Further, as the operation of the statute or of lapse of time were in effect and in reality suspended by the legislation regarding this indebtedness, we cannot perceive how laches could be predicated of the creditor under the facts of this case. It is held to be settled law in New York, under a statute of limitations substantially identical with the statute of this state, that laches cannot be held to take place when there is an existing statute of limitations applicable to the matter litigated; and properly so, for the reason that the doctrine of laches grew up in courts of equity in regard to matters in litigation because there was no statute of limitation applicable, and hence they proceeded on the ground of unexplained delay as evidence, and, by analogy to the statute, refused to enforce the claim because of laches or staleness of the demand sought to be enforced: See Derby v. Yale, 13 Hun (N. Y.), 277; Wood, Lim., sec. 62; and Morse v. Royal, 12 Ves. 373. And certainly no such reason as staleness of demand or laches can be held or assumed to exist, during the running of a continuous trust, years before its expiry, when, by the very meaning and intent of the settlement prescribed by the legislature, the operation of the statute of limitations is suspended, and is to cease running. The board of trustees are the trustees of the creditors for the payment of the indebtedness above referred to, with ample means of payment placed in their hands by the legislature. They can, under powers vested in them by the legislature, levy taxes on the property of the city to raise funds for such payments. They can do this every recurring year; and they have abundant property within the city, subject to their power to levy and collect taxes, to raise these funds during each recurring year. There is no excuse of inability to provide for the means of payment. The means to raise the funds necessary are amply sufficient, and at hand, right before their eyes; and accordingly the idea cannot be entertained for a moment that the taxpayers of Sacramento, owning ample taxables, are unwilling to pay the debts of their city government, honestly contracted for their benefit, or that they desire the stain of repudiation to rest upon their growing and lovely city, to mar its fair fame and its conspicuous beauty.

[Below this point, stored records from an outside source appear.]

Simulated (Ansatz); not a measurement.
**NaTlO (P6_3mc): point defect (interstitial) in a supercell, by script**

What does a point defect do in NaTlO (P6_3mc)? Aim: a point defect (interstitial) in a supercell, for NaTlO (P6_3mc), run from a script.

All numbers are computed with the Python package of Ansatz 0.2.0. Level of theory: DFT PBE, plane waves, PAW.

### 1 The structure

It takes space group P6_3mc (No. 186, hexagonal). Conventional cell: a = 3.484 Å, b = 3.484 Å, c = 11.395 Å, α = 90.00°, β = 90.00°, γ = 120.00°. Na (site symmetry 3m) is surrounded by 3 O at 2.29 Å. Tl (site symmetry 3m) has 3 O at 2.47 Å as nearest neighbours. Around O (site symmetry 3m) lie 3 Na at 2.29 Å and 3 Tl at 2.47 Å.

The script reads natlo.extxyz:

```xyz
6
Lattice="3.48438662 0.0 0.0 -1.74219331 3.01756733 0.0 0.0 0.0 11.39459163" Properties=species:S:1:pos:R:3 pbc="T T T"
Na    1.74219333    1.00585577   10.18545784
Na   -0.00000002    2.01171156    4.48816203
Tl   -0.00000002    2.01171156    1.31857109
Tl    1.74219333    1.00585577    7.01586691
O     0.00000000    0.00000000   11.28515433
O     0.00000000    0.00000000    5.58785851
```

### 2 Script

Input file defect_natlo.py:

*186Further, as to the defense of limitation. The act of limitation is founded on the ground that the proofs of a defense to a claim may cease to exist or be destroyed by lapse or operation of time. This cannot be so in this case. The claim here asserted is bonds signed, sealed, and delivered, having the attestation of such indicia of genuineness and bona fides. They were issued after the original indebtedness was examined into, and found to be justly and honestly due. It would be strange if a register or record was not kept of them by the city authorities. No doubt there was, for their genuineness and honesty are not impugned in this case by any one. These evidences constitute a permanent record, and they may be fairly inferred to exist, and to be in the hand of the city government. No testimony as to the bonds of the petitioning creditor has been lost. They remain in the form of a permanent record, as a check on anyone who may dare to present spurious bonds for funding, and to expose such an attempt. The bonds of the petitioner are presented to the trustees for their inspection, and it is not pretended in any way that they were or could be at all deceived or entrapped. Why, under these circumstances, any delay or laches or staleness should be held to operate against the petitioner here, I cannot see. The whole matter is well attested, and the circumstances existing explained. The city was much embarrassed, and was slow in making payments, even of tile interest on the bonds. The creditor indulgently waited, and now it is urged he should be mulcted for it by losing his debt. Can this be just or equitable, under any view that can be taken of the case? I can see no particle—no scintilla—of equity in any such contention.
Another matter may be adverted to in this connection. It is clear that the legislation in relation to the funding of these bonds was accepted by the authorities of the city of Sacramento, if these acts were not passed by their procurement. It is found in Freehill v. Chamberlain, reported in 65 Cal. 603, 4 Pac. 646 (see eleventh finding in this case), that these acts were procured to be passed by them. Can we not look to the record in the case cited, under section 1875, Code of Civil Procedure, subdivision 8? These facts are of general interest, as a part of the history of the city of Sacramento. Courts should be able to look to them. It is said *187by Heydenfeldt, J., speaking for a concurring court in Irwin v. Phillips, 5 Cal. 146, that “courts are bound to take notice of the political and social condition of the country which they judicially rule.” In Conger v. Weaver, 6 Cal. 556, 65 Am. Dec. 528, the same learned judge, speaking for the court, said: “Every judge is bound to know the history and leading traits which enter into the history of the country where he presides.” Should not these facts be noted as a part of the history of the country? Certain it is, the acts were accepted by the government of Sacramento after they were enacted, and they have reaped the benefit from them that they were designed to secure. After carrying out these acts, and acting under them, they should not now be permitted to turn round, and urge lapse of time as a reason why they should not acknowledge and fund the bonds of an indulgent creditor.
For the foregoing reasons I am of opinion that the lapse 'of time in asking for the funding of the bonds herein involved furnishes no reason or excuse why the prayer of the petitioner herein should not be granted; that to refuse such a prayer would be highly unjust, and sanctioning repudiation of an honest debt; and that the judgment should be reversed, and the cause remanded, with directions to the court below to enter a judgment for petitioner as asked for by him.